Both the Theory of Constraints and Kanban use Little’s Law but under different lenses.
The Theory of Constraints is straightforward and can be associated to a discrete distribution, a histogram. It involves adding up products shipped over time. Using the Five Focusing Steps is the key to success here. As WIP is reduced, the principal observation is that Throughput augmentation first observed at the operational level will subsequently find its way to the financial level. (Field of OPERATIONS MANAGEMENT)
At its root, and as intended by Dr Little, Little’s Law is probabilistic and backward looking. On a CFD, the capacity (output) and demand (input) are drawn on 2 separate lines as seen previously in our example on planes and projects. When the two lines are parallel, and as close as possible to one another, we have a stable and predictable system. It is a law based on stochastic averages observed over long periods of time. The focus in Kanban is to optimize for Lead Times by reducing WIP. (Field of QUEUING THEORY)
In Knowledge-Work, reducing WIP is the trigger to unleash the power of Little’s Law. What happens next is that, upon reducing WIP, Lead Time will decrease and Throughput increase.

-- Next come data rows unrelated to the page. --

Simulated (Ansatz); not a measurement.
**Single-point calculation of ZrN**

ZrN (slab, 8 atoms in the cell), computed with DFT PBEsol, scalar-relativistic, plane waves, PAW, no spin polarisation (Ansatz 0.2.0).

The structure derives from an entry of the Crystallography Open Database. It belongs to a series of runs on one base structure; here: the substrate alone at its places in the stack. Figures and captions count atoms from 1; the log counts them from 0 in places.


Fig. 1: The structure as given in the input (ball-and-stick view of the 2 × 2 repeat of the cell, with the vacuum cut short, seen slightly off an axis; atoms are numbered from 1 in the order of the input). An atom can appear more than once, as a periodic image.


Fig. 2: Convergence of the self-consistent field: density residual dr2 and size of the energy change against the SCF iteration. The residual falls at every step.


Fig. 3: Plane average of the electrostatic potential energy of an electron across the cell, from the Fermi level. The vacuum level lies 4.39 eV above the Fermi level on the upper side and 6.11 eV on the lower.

But we have issues. If WIP levels are indeed under our control, what can justify the increase in Throughput as we have not changed the way we work, ie Touch Time? Theory of Constraints is adamant: Throughput augmentation can only be caused by reducing Touch Time and changing the way we work. This does not happen merely by reducing WIP!
It is now time to introduce and apply the Five Focusing Steps of the Theory of Constraints to shed some light on this.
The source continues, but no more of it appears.